Farmers harvesting early because of drought in U.S.

The worst drought conditions in a generation are sending some U.S. farmers into their fields early to harvest corn. In the Midwest state of Illinois the poor condition of the corn is cutting into farmers’ profits and is driving global prices higher.

The only thing farmer Bruce Nation sees in his cornfields outside Taylorville, Illinois, is heartache.

“This stuff is depressing here. This is hard to look at for me,” he said.

Most of the ears of corn that managed to grow in his fields are much smaller than normal because of the drought. Smaller corn means less to sell, which cuts into Nation’s bottom line.

“Probably, maybe 30 kernels on that whole thing. This is what we are up against,” he said.

Nation was also up against the risk that comes with planting and growing when the cost for seed and fertilizer are at all time highs.

“You are at the mercy of Mother Nature. Some people ask me why I do not gamble. Why, I gamble every day,” he said. “That is just the way it is when you farm.”

As he takes to the fields to harvest — this year about a month ahead of schedule because of the drought — Nation is watching that gamble in real time. Thanks to an Internet connection in his tractor, he keeps a close watch on the rapidly-changing price for his corn and soybeans.

“I watch them every day,” Nation said. “I have a consultant who helps me on my marketing. He watches it every hour.”

Commodity traders on the floor of the Chicago Board of Trade are also keeping close watch over the rapidly changing prices, including’s Matthew Pierce.

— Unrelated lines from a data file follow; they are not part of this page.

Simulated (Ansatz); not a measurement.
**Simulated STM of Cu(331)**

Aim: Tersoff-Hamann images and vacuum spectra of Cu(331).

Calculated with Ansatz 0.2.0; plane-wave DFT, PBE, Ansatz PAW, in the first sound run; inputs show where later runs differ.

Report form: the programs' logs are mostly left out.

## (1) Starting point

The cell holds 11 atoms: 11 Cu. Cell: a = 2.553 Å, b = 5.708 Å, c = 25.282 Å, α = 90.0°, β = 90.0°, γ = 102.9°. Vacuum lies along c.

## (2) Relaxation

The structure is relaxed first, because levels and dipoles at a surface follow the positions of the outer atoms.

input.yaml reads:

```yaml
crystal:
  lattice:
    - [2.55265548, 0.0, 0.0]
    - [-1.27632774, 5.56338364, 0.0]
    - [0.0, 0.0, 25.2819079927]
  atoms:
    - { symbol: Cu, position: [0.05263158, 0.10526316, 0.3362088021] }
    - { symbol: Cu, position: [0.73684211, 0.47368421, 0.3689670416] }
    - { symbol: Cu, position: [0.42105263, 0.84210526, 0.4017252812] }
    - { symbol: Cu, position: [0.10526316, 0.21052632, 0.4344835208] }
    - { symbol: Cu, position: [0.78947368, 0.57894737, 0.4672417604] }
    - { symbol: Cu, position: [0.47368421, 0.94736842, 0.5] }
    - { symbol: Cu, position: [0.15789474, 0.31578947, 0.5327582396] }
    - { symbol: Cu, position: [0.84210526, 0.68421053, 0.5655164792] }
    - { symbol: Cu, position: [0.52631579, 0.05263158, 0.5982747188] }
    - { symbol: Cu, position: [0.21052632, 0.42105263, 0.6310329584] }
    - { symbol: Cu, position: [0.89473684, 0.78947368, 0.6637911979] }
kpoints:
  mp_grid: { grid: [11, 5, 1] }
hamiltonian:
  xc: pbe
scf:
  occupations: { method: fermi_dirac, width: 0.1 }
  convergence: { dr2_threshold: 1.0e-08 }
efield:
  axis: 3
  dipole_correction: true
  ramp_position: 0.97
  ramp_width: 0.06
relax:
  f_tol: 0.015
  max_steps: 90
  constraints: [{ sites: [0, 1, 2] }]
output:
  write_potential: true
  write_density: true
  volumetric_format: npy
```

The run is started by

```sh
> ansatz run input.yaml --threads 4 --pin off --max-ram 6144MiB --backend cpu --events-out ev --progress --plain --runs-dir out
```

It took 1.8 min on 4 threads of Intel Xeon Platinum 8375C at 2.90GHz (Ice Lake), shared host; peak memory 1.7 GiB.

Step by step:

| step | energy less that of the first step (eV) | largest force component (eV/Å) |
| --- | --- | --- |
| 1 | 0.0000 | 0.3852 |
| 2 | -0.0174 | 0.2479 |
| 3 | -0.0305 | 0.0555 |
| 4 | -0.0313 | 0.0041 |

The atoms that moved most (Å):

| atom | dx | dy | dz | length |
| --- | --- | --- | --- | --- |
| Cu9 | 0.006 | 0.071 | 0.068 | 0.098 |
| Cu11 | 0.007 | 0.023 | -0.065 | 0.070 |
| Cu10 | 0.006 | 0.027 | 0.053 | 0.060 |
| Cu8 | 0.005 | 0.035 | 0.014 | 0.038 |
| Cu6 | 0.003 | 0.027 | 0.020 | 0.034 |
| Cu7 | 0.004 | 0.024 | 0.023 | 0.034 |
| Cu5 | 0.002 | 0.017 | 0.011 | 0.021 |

“The drought concerns this year have expanded exponentially as we have approached harvest, and some of the pro-farmer numbers we have seen recently have shown much more damage than was even expected just a month ago,” he said.

Pierce says the outlook for both corn and soybeans gets worse by the day, and has global implications.

“The U.S. exportable surplus is dwindling by the day,” he said. “And China, Japan, South Korea, Mexico are going to be most directly affected by that.

“We are at all time highs on both corn and soybeans, and that hurts everything over the long, long haul,” Pierce continued. “Everybody is going to feel this effect.”

Everybody, including Nation’s neighbors, will feel it. He says they will see an increase in the price of their groceries in about six months.

But despite all he faces, Bruce Nation will not call this year’s drought a disaster.

“I would not say a disaster. I would say a setback,” he said. “It is going to set every body back a little bit. But the farmer has a heck of a human spirit to him, and he is going to go right on plugging. And that is all you can do, keep swinging.”